As preached by Zach Thompson. When you are in a season of pain and God feels distant...


1) Be honest with God.

2) Preach God's truth to yourself.

3) Place your trust in God.


Good morning Christ Fellowship! 

If you haven’t already turned there, we will be in Psalms 42-43 this morning. We’ll read that together in just a moment. 


Each week, it’s our normal practice to go chapter by chapter through books of the Bible. Recently, Timothy has been guiding us through the book of Proverbs, but this week, we are continuing our long journey through the Psalms. 


If you look up at the top of Psalm 42, you can see the superscription. “To the choirmaster. A Maskil of the Sons of Korah. The Sons of Korah were known as the Korahites. They were doorkeepers and worship leaders in the temple. These psalms are psalms of lament that are meant to be sung with other followers of God. 


You might wonder why we are doing two psalms today. It’s generally agreed that Psalms 42 and 43 were originally a single psalm, but they were broken apart for liturgical reasons. They share a common refrain that is repeated through both of them, and the themes are intertwined together, so we are treating them together today. 


Now, if you are able, please stand in honor of the reading of God’s word as we begin.


42 TO THE CHOIRMASTER. A MASKIL OF THE SONS OF KORAH. 



            1       As a deer pants for flowing streams, 

      so pants my soul for you, O God. 

            2       My soul thirsts for God, 

      for the living God. 

                  When shall I come and appear before God? 

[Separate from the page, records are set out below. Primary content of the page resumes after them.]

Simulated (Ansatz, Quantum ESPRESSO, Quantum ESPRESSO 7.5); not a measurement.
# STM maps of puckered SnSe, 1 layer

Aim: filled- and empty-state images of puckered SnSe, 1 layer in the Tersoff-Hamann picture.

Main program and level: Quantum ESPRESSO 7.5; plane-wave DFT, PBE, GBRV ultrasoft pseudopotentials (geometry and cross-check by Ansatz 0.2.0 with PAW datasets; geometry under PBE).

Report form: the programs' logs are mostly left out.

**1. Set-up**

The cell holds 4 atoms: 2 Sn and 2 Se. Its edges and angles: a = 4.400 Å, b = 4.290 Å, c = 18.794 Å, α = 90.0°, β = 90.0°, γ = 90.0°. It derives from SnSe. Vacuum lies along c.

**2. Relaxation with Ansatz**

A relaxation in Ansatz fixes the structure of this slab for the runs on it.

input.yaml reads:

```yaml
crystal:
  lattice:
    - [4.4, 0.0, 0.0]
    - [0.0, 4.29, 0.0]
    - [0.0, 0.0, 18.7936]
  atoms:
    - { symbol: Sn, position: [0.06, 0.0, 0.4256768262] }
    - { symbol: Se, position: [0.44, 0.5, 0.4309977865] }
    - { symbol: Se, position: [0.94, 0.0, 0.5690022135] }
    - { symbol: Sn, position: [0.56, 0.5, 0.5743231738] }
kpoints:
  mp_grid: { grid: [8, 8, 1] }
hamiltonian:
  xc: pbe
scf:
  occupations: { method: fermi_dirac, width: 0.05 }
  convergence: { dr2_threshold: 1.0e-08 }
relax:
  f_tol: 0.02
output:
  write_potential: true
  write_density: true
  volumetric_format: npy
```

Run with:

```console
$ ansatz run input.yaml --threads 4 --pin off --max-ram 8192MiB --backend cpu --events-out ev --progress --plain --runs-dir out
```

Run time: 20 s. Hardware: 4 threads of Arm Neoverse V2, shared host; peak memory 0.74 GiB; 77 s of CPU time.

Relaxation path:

            3       My tears have been my food 

      day and night, 

                  while they say to me all the day long, 

      “Where is your God?” 

            4       These things I remember, 

      as I pour out my soul: 

                  how I would go with the throng 

      and lead them in procession to the House of God 

                  with glad shouts and songs of praise, 

      a multitude keeping festival. 


            5       Why are you cast down, O my soul, 

      and why are you in turmoil within me? 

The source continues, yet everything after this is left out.